Instructor: Now, we're using this toggle component in a little app. This app has some navigation. It also has this article here. It has our switch component with enable emoji. If I click on that, then a whole bunch of our stuff turns into emoji, which is pretty cool.
How does this work? The way that we do is, in the root level of our app, we'll have the toggle component. Then, we take the toggle utilities and state that we have from here. We render the rest of our app, passing along this toggle.
While this is cool, the actual implementation is not. You're going to see a lot of toggle equals toggle all over the place. It's not very fun. In anywhere that needs to use the toggle, it's going to have to accept that as props.
Finally, we do have the nav switch which accepts the toggle. It is able to get the toggler props which will add the on click handler and everything that we need to actually interact with the state.
We're referencing this toggle all over our app. We have to drill our props all over the place just to get the state to the place it needs to be to accomplish this cool emoji effect. This prop drilling isn't really a huge problem in a small application like this, but it quickly becomes unwieldy. We're going to solve this problem by using a new component that we'll create called a provider.
We'll create a new component called toggle provider. This toggle provider is going to take the children it's given. It's going to just simply render those. Then, it'll take the remaining props from this.props. We're going to return our own usage of the toggle component. We'll spread the remaining props over that and specify a render prop. This will accept the toggle state and utilities.
It will render another component that will be responsible for setting up the context for this toggle state. We'll put that on the toggle provider and call it renderer. We'll pass along the toggle state, and helpers and the children.
Let's go ahead and define a static renderer that is a class that extends react.component. This will have a render function that's pretty simple. It just returns this.props.children, because its job is simply to establish the context. We'll say static child context types equals an object that has toggle provider.context name, which we'll declare as a static member here.

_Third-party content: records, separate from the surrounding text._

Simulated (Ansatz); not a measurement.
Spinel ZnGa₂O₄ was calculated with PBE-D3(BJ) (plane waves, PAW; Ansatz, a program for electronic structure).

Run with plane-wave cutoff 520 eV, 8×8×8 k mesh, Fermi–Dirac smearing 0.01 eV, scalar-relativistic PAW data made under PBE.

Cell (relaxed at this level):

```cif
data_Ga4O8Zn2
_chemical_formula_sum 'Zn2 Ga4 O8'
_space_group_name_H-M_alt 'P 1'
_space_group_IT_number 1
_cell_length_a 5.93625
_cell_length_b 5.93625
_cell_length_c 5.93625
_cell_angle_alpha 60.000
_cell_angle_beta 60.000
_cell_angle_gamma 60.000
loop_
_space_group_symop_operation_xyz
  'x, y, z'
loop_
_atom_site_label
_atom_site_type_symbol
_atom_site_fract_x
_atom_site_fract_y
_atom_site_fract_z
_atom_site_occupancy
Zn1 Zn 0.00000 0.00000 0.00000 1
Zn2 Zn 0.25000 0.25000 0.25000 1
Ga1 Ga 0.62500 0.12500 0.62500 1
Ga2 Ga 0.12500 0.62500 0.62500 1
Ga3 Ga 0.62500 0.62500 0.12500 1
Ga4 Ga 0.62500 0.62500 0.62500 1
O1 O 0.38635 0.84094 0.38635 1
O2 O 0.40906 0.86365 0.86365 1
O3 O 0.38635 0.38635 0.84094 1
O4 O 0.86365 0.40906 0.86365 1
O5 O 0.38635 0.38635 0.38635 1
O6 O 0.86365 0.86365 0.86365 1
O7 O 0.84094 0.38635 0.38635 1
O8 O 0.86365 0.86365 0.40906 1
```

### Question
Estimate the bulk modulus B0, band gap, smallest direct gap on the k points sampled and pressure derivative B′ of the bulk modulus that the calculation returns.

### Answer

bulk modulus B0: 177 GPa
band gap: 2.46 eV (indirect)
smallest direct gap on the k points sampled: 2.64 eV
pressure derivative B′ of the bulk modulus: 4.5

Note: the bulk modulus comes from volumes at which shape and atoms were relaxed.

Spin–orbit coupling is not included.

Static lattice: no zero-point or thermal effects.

Context name, we'll just call it toggle something that's pretty unique, hopefully nobody will clash with that. We'll assign this to prop types.object.is required. We'll define get child context will return an object with toggle provider.context name this.props.toggle. Great.
Now, we have this component called toggle provider that's able to take a toggle, put the toggle object in context, and now we need to create a component to get that toggle object out of the context. This one will be pretty simple.
It'll just be a function called connected toggle. That'll take props and context. It'll return props.render. This will be a render prop. We'll get out of context toggle provider.context name. To tell React that we want the toggle provider context, we'll say connected toggle.context types equals this object with toggle provider.context name and prop types.object.is required.
Now, I'm going to take this toggle provider component and wrap my entire app inside the toggle provider. We'll need to do a little bit of refactoring. Instead of a toggle here, the toggle provider is going to rendering our toggle. We'll get rid of that and that. We no longer need to pass along the toggle here. We only need to go to the places that are using the toggle.
If we go to the post, we see that nobody's actually using the toggle. We're just forwarding it along. We'll get rid of this and that. Here in the article, we are using toggle. Rather than getting toggle from props, we're going to get it from our connected toggle component, which accepts a render prop. That's going to get us our toggle. Then, we can put this inside of here. That'll do it for us.
Now, I saved it. It blanked out my screen. That's because things are all messed up now. I'm going to have to do a little bit more refactoring. Let's continue on here.
We'll take this out. We'll use our connected toggle, and our article is done. Now, let's look at the title. We're not going to get toggle from props anymore. We do need it right here. We can do connected toggle. Cool. Then the subtitle. We can get rid of toggle here. We'll return connected toggle. Header is not using the toggle at all. We can get rid of that and get rid of these. No more prop drilling for us.
Now, switch is using the toggle. We'll get rid of the prop. We'll say connected toggle and returns what it had before. The switch will also need to get the connected toggle. Finally, our nav, it won't get toggle from the props anymore. We'll wrap all of this in connected toggle with render.
It looks like I missed this. We don't need to forward on the toggle to subtitle anymore. Great. With that refactor, everything is working just fine. We no longer need to drill props all over the app. We can just reach into context with this connected toggle component to get and manipulate the state of the toggle.
We made this work by using this toggle provider. This is called the provider pattern. It works by leveraging the context API with child context types and get child context as part of the provider, and a component that allows you to access the context throughout the rest of your application.
To do this, we just created a new component called toggle provider. We didn't have to change the toggle component implementation at all. We just leveraged the render prop. When our render prop is rendered, we use a toggle provider renderer that forwards along the toggle and children as a prop.
We have this static class defined as part of our toggle provider called renderer which establishes the child context types, renders the children, and provides the child context. We create this small component called connected toggle which allows us to reach into context and get the toggle context.